The protectorate must have the credit of having been at least perfectly true to the great end of settlement, and of having been, however arbitrary, yet perfectly honest in its arbitrariness. It was quite free from the jugglery with recognised names and institutions which is the chosen device of modern despotism. The three points of the Cromwellian programme—restoration, so far as might be, of the old constitution, reform of the law, and the protection of the godly interest—were really inconsistent with each other, for to restore the constitution was impossible without a restoration of royalism, and the restoration of royalism meant the subjection of the godly, while a reformation of the law, not resting on a constitutional basis, hung only on the thread of a single life. His effort, however, to govern constitutionally was genuine and persistent. Two conditions he always announced as fundamental, the sovereignty of the protector, and the maintenance of liberty of conscience. The protectorate was ‘what he would be rolled in the grave and covered with infamy sooner than give up.’ It was for a liberty of conscience, he always said, better than episcopacy or presbyterianism had allowed, that the army, the true national representative, had shed its blood. To surrender it would be to violate his most sacred trust. Subject to these two conditions he would give parliament its way, but {362} in the first the republican minority, in the second the presbyterian majority, would not acquiesce. One of his parliaments imprisoned Biddle the socinian, the other was very near burning poor James Nayler, the quaker, but finally let him off with putting him on the pillory and boring through his tongue. In both cases Cromwell interfered. The final breach, however, with each of his parliaments was due to its insisting on a discussion of the basis of government by a single person. To tolerate this, in the presence of royalist plots, sanctioned by a proclamation in Charles Stuart’s name for the assassination of ‘the base mechanic fellow, Oliver Cromwell,’ and of fifth-monarchy men who were gathering arms to fight for ‘king Jesus’ under the standard of the tribe of Judah, would have been ‘to let all run back to blood again.’

He was thus constrained to carry out the reform of law, and the settlement of religion, by the method of ordinances of council, most of which were subsequently confirmed by his second parliament. In this way he reformed chancery and simplified legal procedure. As regarded the church, since the dissolution of the assembly, there had been, as I before explained, no regular system, but the only recognised way of becoming eligible for a benefice was through presbyterian ordination, though it was probably not uniformly resorted to. For this Cromwell substituted a board of ordination, representing presbyterians, independents, and baptist preachers alike, and containing a certain number of laymen. No one was to have a claim to levy tithes till approved by this board, which seems, however, to have had power to delegate its authority to subordinate boards in the provinces. Other county boards were established for ‘detecting and rejecting scandalous, ignorant, and insufficient ministers.’ An ordinance for the more equal distribution of church property completed the ecclesiastical reform.

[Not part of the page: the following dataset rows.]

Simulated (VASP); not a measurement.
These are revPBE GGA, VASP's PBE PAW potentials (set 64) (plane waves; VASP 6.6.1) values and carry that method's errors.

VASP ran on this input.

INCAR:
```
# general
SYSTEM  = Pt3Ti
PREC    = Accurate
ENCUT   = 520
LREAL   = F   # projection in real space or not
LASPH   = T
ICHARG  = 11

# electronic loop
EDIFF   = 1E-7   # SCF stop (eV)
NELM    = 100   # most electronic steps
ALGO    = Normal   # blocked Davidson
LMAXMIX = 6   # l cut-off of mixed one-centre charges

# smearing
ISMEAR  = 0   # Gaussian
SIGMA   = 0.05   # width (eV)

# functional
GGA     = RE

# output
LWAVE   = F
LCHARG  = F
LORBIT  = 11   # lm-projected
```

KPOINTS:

This scheme was liberally worked, and except to the believers in the necessity of episcopal ‘succession,’ for which Cromwell had no bowels, opened a wider door than has been open since. It appears that episcopalians in Baxter’s sense, and arminians, had now access to the benefices, though the ordainers might sometimes be more severe with them than with others. Even the high prelatists, so long as they kept free from plots, were allowed to form congregations and use the common prayer, which had never been the case under {363} the presbyterian rÉgime. Of the fidelity of Cromwell to the work of reformation and godliness, which he had undertaken to reconcile with a general settlement, the best evidence is the eye-witness of Baxter and Burnet; both were royalists, and Baxter, at least, personally unfriendly to Cromwell.

The unruliness of the elements which Cromwell had wrought into a system of rational government became sufficiently apparent at his death. My limits do not allow me to trace minutely the course of events which led to the restoration. For some time a triangular contest went on between the junto of officers, headed by Fleetwood and Lambert, which Cromwell had kept in hand to the last, the court party of real statesmen, such as Thurloe and Whitelock, who supported Richard Cromwell, and the republicans headed by Vane and Scott. The slumbering fanaticism of Fleetwood once more broke out into a zeal for a dominion of grace. He allowed the officers, whom Cromwell had kept at their commands at a distance, to get together in London, and collogue with the more violent clergy. Henry Cromwell, watching events from Ireland, saw what was coming and warned Fleetwood in a tone worthy of his father’s son. Fleetwood, however, was deaf to such advice, and finally combined with the republicans to overthrow Richard Cromwell and restore the Rump parliament. Tho republicans, however, though they did not scruple now any more than they had done in 1648, to apply to the soldiers for support, could not long agree with them. The Rump soon took courage to cashier the dangerous officers, and afterwards, at the request of Monk, who was advancing from Scotland with an army purged of enthusiasts, removed their regiments from London. The situation was now at Monk’s command. The presbyterians, still in possession of most of the pulpits, began to reassert their claims, and Monk, a man without ideas, combined with them as the stronger party. After a brief saturnalia of ordinances against quakers and sectaries, they listened to the fair promises of Charles Stuart, and gave themselves over to a king who was already a papist, and a court which had but one strong conviction, that presbyterianism was no religion for a gentleman.

Thus ended, apparently in simple catastrophe, the enterprise of projecting into sudden reality the impulse of spiritual freedom. Its only result, as it might seem, had been to {364} prevent the transition of the feudal into an absolute monarchy, and thus to prepare the way for the plutocracy under feudal forms which has governed England since the death of William III. This, however, is but a superficial view. Two palpable benefits the short triumph of puritanism did win for England. It saved it from the catholic reaction, and it created the ‘dissenting bodies.’ If it seems but a poor change from the fanatic sacerdotalism of Laud to the genteel and interested sacerdotalism of modern English churchmanship, yet the fifteen years of vigorous growth which Cromwell’s sword secured for the church of the sectaries, gave it a permanent force which no reaction could suppress, and which has since been the great spring of political life in England. The higher enthusiasm, however, which breathed in Cromwell and Vane, was not puritanic or English merely. It belonged to the universal spiritual force which as ecstasy, mysticism, quietism, philosophy, is in permanent collision with the carnal interests of the world, and which, if it conquers them for a moment, yet again sinks under them, that it may transmute them more thoroughly to its service.

‘Death,’ said Vane on the scaffold, ‘is a little word, but it is a great work to die.’ So his own enthusiasm died that it might rise again. It was sown in the weakness of feeling, that it might be raised in the intellectual comprehension which is power. ‘The people of England,’ he said again, ‘have been long asleep. I doubt they will be hungry when they awake.’

They have slept, we may say, another two hundred years. If they should yet wake and be hungry, they will find their food in the ideas which, with much blindness and weakness, he vainly offered them, cleared and ripened by a philosophy of which he did not dream.